Driving the international border road to Socompa Pass in the Andes

Paso Socompa is an international high mountain pass at an elevation of 3.876m (12,716ft) above the sea level, on the Argentinian-Chilean border.

Paso Socompa

Where is Socompa Pass?

Set high in the Andes mountain range, the pass links the Antofagasta Region of Chile with the Argentine province of Salta, in the Los Andes Department. It’s one of the less-traveled high routes between Argentina and Chile. The pass is named after Socompa volcano, a 6,031m giant.

Is the road through Socompa Pass unpaved?

The road through the summit is entirely unpaved in pretty bad conditions. It’s called B-55 in Chile and Ruta Provincial 163 in Argentina. Only off-road vehicles are recommended.

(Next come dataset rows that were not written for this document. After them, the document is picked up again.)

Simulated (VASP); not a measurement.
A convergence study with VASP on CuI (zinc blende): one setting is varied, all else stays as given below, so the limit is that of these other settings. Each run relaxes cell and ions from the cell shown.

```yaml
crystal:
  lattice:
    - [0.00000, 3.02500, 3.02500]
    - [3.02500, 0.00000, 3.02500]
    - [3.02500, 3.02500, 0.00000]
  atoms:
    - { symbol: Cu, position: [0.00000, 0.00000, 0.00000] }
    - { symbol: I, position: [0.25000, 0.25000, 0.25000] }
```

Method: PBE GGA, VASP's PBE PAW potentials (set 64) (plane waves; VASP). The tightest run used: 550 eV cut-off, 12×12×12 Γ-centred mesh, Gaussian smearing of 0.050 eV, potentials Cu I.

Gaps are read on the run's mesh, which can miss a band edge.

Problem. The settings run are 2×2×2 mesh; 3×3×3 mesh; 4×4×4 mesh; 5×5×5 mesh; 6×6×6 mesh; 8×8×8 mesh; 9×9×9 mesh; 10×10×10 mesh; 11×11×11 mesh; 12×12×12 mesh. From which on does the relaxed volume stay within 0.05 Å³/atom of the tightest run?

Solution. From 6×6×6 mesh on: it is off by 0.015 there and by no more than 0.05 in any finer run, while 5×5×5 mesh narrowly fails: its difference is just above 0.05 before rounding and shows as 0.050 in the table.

How challenging is Socompa Pass?

The drive is rather remote. The bad surface, a lack of water sources, zero traffic, and the heat in the desert make this a very challenging drive. The pass has been used by the Rally Dakar. At the summit, there’s an abandoned train station. It’s important to stay on marked roads when traveling in this zone. Chile had tense relations with Argentina in the 1970s, and the military government decided to mine its northern border to prevent an invasion. Minefields are found in Chile’s southern border with Argentina in Patagonia. Minefields are generally marked, but markers may have shifted or may not be visible. Follow clearly identified roads and trails when traveling in minefield areas. Border crossings should only be made at authorized locations. Consult with park or other local officials concerning minefields and other hazards. The air dryness and the oscillation of temperatures that take place during the day and night are some of the features of this area. The day is warm due to direct sunlight, and nights are extremely cold.